Supreme Court Revisits Miranda-Again

You have the right to remain silent. Anything you say can and will be used against you in a court of law. You have the right to have an attorney present during questioning. If you cannot afford one, one will be appointed for you.

These warnings and rights have been the law in this country since 1966 when the Supreme Court decided Miranda v. Arizona. Yet the Court has revisited the opinion fifty times since then. Why?

In 2000, the Supreme Court refused to overturn the decision. Yet, this week, it will revisit three cases, from Missouri, Colorado and Nebraska, and a verdict for the police in any one of them will sound the death knell for Miranda.

None of the three cases will overturn Miranda directly.

The new cases pose a different and still unresolved question: What happens if the police either deliberately or inadvertently do not warn a suspect of his or her rights before questioning? If there is no penalty for violating the Miranda rights, police will not follow them, the rule's defenders say.

For all practical purposes, Miranda will be a dead letter" if the justices side with police and prosecutors in all three cases, said Stephen Schulhofer, a law expert at the Brennan Center for Justice in New York. University of Michigan law professor Yale Kamisar agrees. "They would be overruling Miranda without saying so," he said.

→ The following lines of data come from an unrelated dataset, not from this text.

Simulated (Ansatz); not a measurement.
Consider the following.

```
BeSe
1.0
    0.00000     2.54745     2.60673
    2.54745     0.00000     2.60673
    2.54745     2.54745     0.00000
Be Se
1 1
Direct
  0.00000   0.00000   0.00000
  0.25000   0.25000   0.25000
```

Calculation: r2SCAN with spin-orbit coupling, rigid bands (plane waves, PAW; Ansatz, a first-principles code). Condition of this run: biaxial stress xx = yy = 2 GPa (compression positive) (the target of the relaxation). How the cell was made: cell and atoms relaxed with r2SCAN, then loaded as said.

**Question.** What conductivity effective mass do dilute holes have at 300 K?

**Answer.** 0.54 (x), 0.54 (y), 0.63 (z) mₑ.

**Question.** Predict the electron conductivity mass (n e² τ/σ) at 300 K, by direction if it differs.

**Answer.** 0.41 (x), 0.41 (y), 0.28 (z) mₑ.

The first case , Missouri v. Siebert, will decide whether police can question first and warn later. At issue is the dubious police practice of two-part interrogations used to deliberately sneak around the Miranda requirement:

The police questioned Patrice Seibert without a Miranda warning until they got her to make an admission. Then, after a break long enough to claim that a new interrogation had begun, they gave her a Miranda warning and resumed questioning. They referred to her prior admission and got her to acknowledge it.

The Missouri Supreme Court threw out the confession in the case:

Two-part interrogations allow the police to put off the Miranda warning until the hard part is over. If police officers can do this, the court concluded, Miranda will be "meaningless."

The second case "tests whether police and prosecutors may use physical evidence, such as a gun or drugs, despite a Miranda violation."

The third case involves the police questioning an accused after he had been charged without giving him Miranda warnings or allowing him to consult with his lawyer before deciding whether to answer them.

For the facts of the three new cases along with historical context, we recommend Richard Willig's article in USA Today.

For the reasons the Supreme Court should refuse to weaken Miranda, we recommend Don't Make Miranda Meaningless by former FBI Director William Sessions (under Reagan and Bush I) and James E. Johnson, the Treasury Department's undersecretary for enforcement during the Clinton administration.

Making pre-interrogation warnings merely optional would be a terrible loss for the criminal justice system, the Constitution and the people of this nation. By placing the decision to speak squarely in the suspect's hands, Miranda ensures a fairer process, one that leads to more accurate outcomes and promotes public trust in the system. Indeed, as the Supreme Court itself noted just three years ago, Miranda has become "part of our national culture." Retreating from Miranda or permitting officers to flout its requirements in this fashion would erode public confidence in law enforcement and be destructive of the rule of law.

The court should affirm that Miranda imposes clear obligations upon police. It would be a mistake for the Supreme Court to overturn the Missouri decision. To enforce the law effectively, we must also uphold and respect it.